Russia temporarily disconnected from the World Wide Web in a successful trial of its ‘sovereign internet’ technology, as reported by RBC.
Russia has been considering the concept of a "sovereign internet”, namely cutting itself off from the World Wide Web. The Kremlin has been uncomfortable with the way the global internet is run since 2014, when relations between Russia and the West soured following the annexation of Crimea from Ukraine.
Moscow has therefore been exploring options to tighten control over the internet within the country. However, attempts have tended to backfire, notably with its failure to ban the messaging service Telegram.
A source quoted by RBC said that the trial, carried out between June 15 and July 15, “tested the capabilities of physically disconnecting the Russian section of the internet”. Another source said that while the results still have to be analysed, the tests were “provisionally recognised as successful”.
According to RBC, state-run telco Rostelecom and Russia’s big four mobile phone providers took part in the tests.

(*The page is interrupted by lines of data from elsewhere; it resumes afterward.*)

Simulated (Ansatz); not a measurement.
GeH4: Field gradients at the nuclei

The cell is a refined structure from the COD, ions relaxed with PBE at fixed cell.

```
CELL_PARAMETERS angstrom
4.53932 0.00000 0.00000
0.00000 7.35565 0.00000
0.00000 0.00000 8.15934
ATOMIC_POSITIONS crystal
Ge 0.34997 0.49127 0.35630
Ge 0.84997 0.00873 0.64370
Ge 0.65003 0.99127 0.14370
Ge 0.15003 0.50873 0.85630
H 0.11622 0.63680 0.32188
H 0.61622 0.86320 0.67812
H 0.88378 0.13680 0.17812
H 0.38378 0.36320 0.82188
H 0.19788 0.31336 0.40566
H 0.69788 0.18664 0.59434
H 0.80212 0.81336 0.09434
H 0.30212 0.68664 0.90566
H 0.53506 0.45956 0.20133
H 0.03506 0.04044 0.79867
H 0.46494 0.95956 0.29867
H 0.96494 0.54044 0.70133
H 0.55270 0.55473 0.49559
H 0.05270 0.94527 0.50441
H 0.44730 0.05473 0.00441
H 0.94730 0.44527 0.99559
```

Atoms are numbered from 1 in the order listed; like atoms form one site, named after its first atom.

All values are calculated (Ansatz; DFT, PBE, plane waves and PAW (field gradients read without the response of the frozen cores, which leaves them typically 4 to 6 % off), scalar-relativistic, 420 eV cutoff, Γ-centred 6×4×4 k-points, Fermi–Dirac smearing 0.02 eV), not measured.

In November 2019, Russia adopted regulations that created a legal framework for centralised state management of the internet within Russia's borders. The regulations also built a framework for potentially tighter state control over content available online to users in Russia.
As reported earlier this year, Russian telecom companies are understood to have been installing, at authorities' demand, equipment that would enable the filtering of online traffic and, in the case of Russia's breaking away from the global internet, would maintain the operation of the Russian internet segment.